Matthew Fraser
A lack of specialist financial training led to bad reporting of the economic crisis, claims Matthew Fraser, research fellow at the INSEAD business school and adjunct professor at the American University of Paris.

Fraser, who earlier in his career was editor-in-chief of Canadian daily newspaper, National Post, told delegates at the Journalism in Crisis conference at the University of Westminster last week that he believed the way journalists in the US and the UK were trained had led to inaccurate and tardy reporting of the economic crash.
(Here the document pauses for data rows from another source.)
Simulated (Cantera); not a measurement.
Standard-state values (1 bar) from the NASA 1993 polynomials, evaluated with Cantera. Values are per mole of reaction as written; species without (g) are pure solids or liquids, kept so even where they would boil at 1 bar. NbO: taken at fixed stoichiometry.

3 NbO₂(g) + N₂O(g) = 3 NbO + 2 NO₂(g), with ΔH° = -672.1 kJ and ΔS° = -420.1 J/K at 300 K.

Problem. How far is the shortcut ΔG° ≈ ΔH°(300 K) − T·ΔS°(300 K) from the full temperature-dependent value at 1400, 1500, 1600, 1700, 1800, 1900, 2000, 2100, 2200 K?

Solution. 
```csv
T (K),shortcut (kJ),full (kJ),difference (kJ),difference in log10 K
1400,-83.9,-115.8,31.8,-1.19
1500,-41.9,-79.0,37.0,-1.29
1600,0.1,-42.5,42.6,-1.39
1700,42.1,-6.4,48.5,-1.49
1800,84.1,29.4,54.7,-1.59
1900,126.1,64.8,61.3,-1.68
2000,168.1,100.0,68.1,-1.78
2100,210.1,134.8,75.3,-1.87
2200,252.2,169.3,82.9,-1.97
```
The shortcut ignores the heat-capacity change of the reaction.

American financial journalists were left ill-equipped to report the crisis as a result of general journalistic training; while British counterparts frequently arrive at quality nationals and the BBC with general degrees from either Cambridge or Oxford University, he told Journalism.co.uk.

This had 'serious implications for business journalism, especially in times of crisis', said Fraser, who also lectures at the Institut d'Etudes Politiques de Paris.

Fraser's comments echoed accusations made in the POLIS report published last year, at the think-tank's high-profile debate in February, and also the Columbia Journalism Review's assessment of coverage.

"In the US there are hundreds and hundreds of journalism schools and there students receive training in journalism; what they don't get - with very few exceptions - is financial training: quantitative skills, learning how to read balance sheets, economics, understanding how economies function, macro and micro economics," Fraser told Journalism.co.uk.

"Most journalism students enter the 'profession' - and I put the word in quotes because it's not really a profession - without any quantitative skills whatsoever.

"They go into business journalism and they're very ill-equipped to cover markets. They sort of learn it as they go."

In the UK, he believes a different tradition of training has led to a similar dearth of skills: "Until recently there weren't many journalism schools in the UK. Journalism education is an American import into Britain," he said.

"Traditionally, the top newspapers in Fleet Street and the BBC recruited from Oxbridge. They're the students who studied classics, or PPE (philosophy, politics and economics) or anthropology or sociology.

"Because they had a good second, or a first, they would get a good job at the BBC, the Financial Times, the Times or the Telegraph, and off they went. Good example is Boris Johnson, currently the mayor of London. Fleet Street and the BBC rarely recruited from these peripheral universities like Bradford or Keele.

"The British tradition is very amateur, amateur in the noble sense of the word. I don't mean amateur in the sense that they don't know what they're talking about, but amateur in that you could get a very good, senior job on Fleet Street with simply a very general degree from Oxford or Cambridge.

"Like in the US, they entered the profession without any financial or quantitative training."

Too little, too late, says Fraser
Very few journalists covered the financial crisis ahead of the first major crashes, and those that did, were senior columnists who were not writing big investigations, he added.

"With rare exceptions, journalists were not writing about the crisis before [it happened]: most journalists in the US and the UK started writing about the crisis after the institutions started to collapse," he said.

It would be, he said, like reporting on the Second World War, once war had already broken out: "Think about journalists only writing about the war after Hitler invades Poland and not actually seeing that Nazi Germany posed a threat to Europe and the world.

"There is always a market for sharp analysis and commentary. The problem - at least in the US - is that commentary and news are not only separated in the newspaper, but they're separated physically in the building."

What is needed, he added, is 'forensic accounting', which is key to discovering which companies are hiding things, via expenses and bonuses, for example.

"You need reporters who absolutely understand the numbers and understand balance sheet mergers and acquisitions, how companies are valued and audit procedures."